Bitcoins Will Buy BGP Security? Come On…

Here’s another interesting talk from RIPE77: Routing Attacks in Cryptocurrencies explaining how BGP hijacks can impact cryptocurrencies.

TL&DR: Bitcoin is not nearly decentralized enough to be resistant to simple and relatively easy BGP manipulations.

Is that a BGP problem? Obviously not – it’s just that what people think they know about bitcoin has no basis in reality. According to the talk all you have to do to disrupt bitcoin global infrastructure is to take ten prefixes offline. Oh, and then there’s the small matter of “bitcoin messages being propagated unencrypted and without any integrity guarantees.” Looks like the whole thing really was a proof-of-concept that escaped from the lab.

On a totally unrelated note, that talk follows the great recipe a friend of mine working in academia his whole life described decades ago when looking for the topic of his PhD thesis: “Take two unrelated research areas, and find a way to mix them together. You’re almost guaranteed to have something unique and publishable.

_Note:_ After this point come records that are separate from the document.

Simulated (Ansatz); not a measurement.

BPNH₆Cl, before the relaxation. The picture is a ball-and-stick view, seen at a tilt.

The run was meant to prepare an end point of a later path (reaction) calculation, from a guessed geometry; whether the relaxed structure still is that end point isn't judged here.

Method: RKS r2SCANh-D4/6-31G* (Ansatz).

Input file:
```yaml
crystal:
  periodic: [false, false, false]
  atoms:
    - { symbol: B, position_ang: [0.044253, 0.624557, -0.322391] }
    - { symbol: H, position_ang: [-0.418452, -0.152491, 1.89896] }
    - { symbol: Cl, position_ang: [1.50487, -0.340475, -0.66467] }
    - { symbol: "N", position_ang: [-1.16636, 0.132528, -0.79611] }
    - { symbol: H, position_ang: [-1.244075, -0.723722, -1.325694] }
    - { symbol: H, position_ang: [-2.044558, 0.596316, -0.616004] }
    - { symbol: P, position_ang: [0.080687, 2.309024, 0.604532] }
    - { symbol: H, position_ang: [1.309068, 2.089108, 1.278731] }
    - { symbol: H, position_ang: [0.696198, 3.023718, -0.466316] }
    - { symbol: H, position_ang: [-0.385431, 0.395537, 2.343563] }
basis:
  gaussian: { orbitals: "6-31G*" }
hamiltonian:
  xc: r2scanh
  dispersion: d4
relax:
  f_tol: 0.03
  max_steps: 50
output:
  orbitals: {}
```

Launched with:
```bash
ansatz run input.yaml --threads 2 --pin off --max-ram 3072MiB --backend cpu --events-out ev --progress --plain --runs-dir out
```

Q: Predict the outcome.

Not unexpected, some people quickly latched onto this unique combination, resulting in articles like Real Money Can’t Buy Routing Security… But BitCoin Might. Unfortunately that’s just wishful thinking.

BGP routing security is a business problem, and there’s orders of magnitude more money made on the Internet the traditional way… yet none of those players are willing to pay the ISPs to build a secure infrastructure and use non-public infrastructure for mission-critical communication. Bitcoin miners might just find it easier to go down that same path.

9 comments:

  1. It seems that you belittle the situation. Route leaking/hijacking is a real problem. But the RPKI thing fails because of the small percentage of participants (how much is the adoption of RPKI?). It's certainly a business problem but that insight doesn't solve the existing problem.
    Replies
    1. You did read the "BGP routing security is a business problem" post I linked to, and the original post by Russ White, did you?

      Route leaking and hijacking is solvable without any new technology (solutions described in RFC 7454 are good enough), if only there would be interest and commercial motivation in solving it. Right now it seems like nobody is willing to foot the bill.
    2. Yes, I read the two posts before. So you would rely on the quality of IRR data and ISPs filtering prefixes for you? Well, tell that to the marines. Why not just doing DNSSEC without cryptography?
    3. Why would you not trust the IRR data? Oh wait... because nobody is motivated enough to keep it current... become nobody has the guts (or motivation) to enforce it, apart from Job Snijders.

      And how do you think RPKI will change things? It's just another database that needs to be kept up-to-date, and if nobody is punished for not keeping the data current, nothing will ever change.
    4. And who guarantees that the data from IRR is valid? The users themselves? You must be joking. It's about trust and "not another database to maintain". The problem is the enforcement of the cryptography. No one takes responsibility for that. Same for DNSSEC. If it would be enforced and you don't participate, your public subnets become unreachable through invalidation. I bet you then quickly move your fat fingers to come back online.
    5. > And who guarantees that the data from IRR is valid? The users themselves? You must be joking.

      Why? PGP solved a long time ago this problem using the Web of Trust concept, users validate themselves

      > If it would be enforced and you don't participate, your public subnets become unreachable through invalidation

      I think that's a trade off between security and usability, and from people with experience using IPSEC and suffering all the weird failures and strange problems, they don't want their sessions failing because of this
    6. Great idea. You know how PGP works? How do you manage let's say 100'000 public keys? How does PGP scale? Maybe you missed the topic it's not about email security.
    7. I think that I'm not missing the topic, just I didn't articulate it well enough :)
      I tried to mean that if you use PGP to do the updates to IRR http://www.radb.net/support/authentication1.php it's reasonably secure, and nobody can add malicious data.
      Then, if you use filters based in the IRR data and you are not updating the data, you have the results that you are proposing
      >If it would be enforced and you don't participate, your public subnets become unreachable through invalidation. I bet you then quickly move your fat fingers to come back online.